Editing of KBART files

Frequent errors

When editing KBART files, some errors occur very frequently and should be avoided.

  • Incorrect character encoding: The character encoding of the KBART file must be UTF-8. Some providers differ from this standard, but the character encoding can also change unintentionally in the course of editing KBART files. Therefore, you should always check it.
  • Reformatting dates: Dates such as publication dates, coverage dates, etc. must be given in the format YYYY-MM-DD. Spreadsheet editors sometimes automatically change this pattern to other formats such as DD.MM.YYYY. This reformatting must be avoided.
  • Reformatting ISBNs: Sometimes the ISBN-13 in particular is present without hyphens. Spreadsheet editors then misinterpret it as a numerical value and display it in exponential notation (e.g. 9.78179E+12). This causes the last digits to be lost and the ISBN becomes unusable.

Microsoft Excel

KBART files cannot be loaded with Excel via the ‘Open’ menu. They must be imported in an empty workbook via the menu item Data > From Text/CSV.

Screenshot of an empty Excel document with the menu item From Text/CSV framed in red

Import settings

An import window will open. In this window it is extremely important to make the following settings correctly:

Screenshot of the file Excel window import settings
  • File origin: Here you can select the character encoding in which the KBART file is available. This is not automatically recognized by Excel. Excel suggests the encoding 1252: Western European (Windows), which is wrong in most cases. According to the NISO standard, the encoding must be 65001: Unicode (UTF-8). Select this encoding from the dropdown. Note: It is possible that providers do not follow the NISO standard and choose a different encoding. In this case, please select the encoding used by the provider. To learn how to identify the encoding, see the section ‘Recognize and correct character encoding’.
  • Delimiter: For KBART files, tab stops are the default delimiters. So select Tab. Usually this selection is already made.
  • Data type Detection: Select ‘Do not detect data types’, because Excel can corrupt the data by an incorrect data type recognition.

Correction of header row

Excel does not recognise the column heading row of the KBART file as headings and adds another row.

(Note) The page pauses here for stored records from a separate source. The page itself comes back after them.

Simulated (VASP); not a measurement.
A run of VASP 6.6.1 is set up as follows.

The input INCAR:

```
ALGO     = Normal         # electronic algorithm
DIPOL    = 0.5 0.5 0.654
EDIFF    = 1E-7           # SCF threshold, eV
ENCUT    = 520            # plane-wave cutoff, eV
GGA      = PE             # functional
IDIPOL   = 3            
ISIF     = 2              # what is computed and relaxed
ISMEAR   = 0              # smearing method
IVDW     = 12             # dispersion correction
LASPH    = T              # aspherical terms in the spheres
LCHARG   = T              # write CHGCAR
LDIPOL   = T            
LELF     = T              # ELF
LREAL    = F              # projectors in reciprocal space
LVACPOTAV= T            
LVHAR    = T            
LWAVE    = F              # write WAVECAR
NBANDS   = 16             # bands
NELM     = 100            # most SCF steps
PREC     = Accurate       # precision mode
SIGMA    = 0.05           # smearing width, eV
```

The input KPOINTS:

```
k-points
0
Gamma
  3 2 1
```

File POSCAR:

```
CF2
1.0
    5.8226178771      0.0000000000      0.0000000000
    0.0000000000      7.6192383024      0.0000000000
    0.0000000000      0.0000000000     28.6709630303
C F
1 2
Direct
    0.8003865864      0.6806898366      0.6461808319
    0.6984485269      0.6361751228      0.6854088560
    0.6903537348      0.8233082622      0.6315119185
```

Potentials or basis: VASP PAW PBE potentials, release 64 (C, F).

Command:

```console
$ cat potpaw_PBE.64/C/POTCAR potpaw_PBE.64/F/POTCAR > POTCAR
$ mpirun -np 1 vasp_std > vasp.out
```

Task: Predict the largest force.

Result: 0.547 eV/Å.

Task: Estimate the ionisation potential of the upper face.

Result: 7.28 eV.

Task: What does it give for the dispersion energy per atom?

Screenshot of an Excel list in which the term header is outlined in red
  • Deselect this line as a heading line. To do this, remove the check mark under Design > Header Row.
  • Now delete the empty row by right-clicking on the row number ‘1’ and selecting Delete from the context menu.

Editing the KBART file

You can now edit the file as you wish. Please note the standards of the KBART format, which are summarised here .

Saving the KBART file

Save the KBART file via File > Save as. After you have selected a storage location, a window appears. Here you have to select the following settings:

  • File type: Text (tab-delimited) (*.txt)
  • Tools > Web Options > Encoding tab > Save document as: Unicode (UTF-8)

You confirm the selection via ‘OK’. The following note that the file type does not support workbooks with multiple sheets, you also confirm with ‘OK’.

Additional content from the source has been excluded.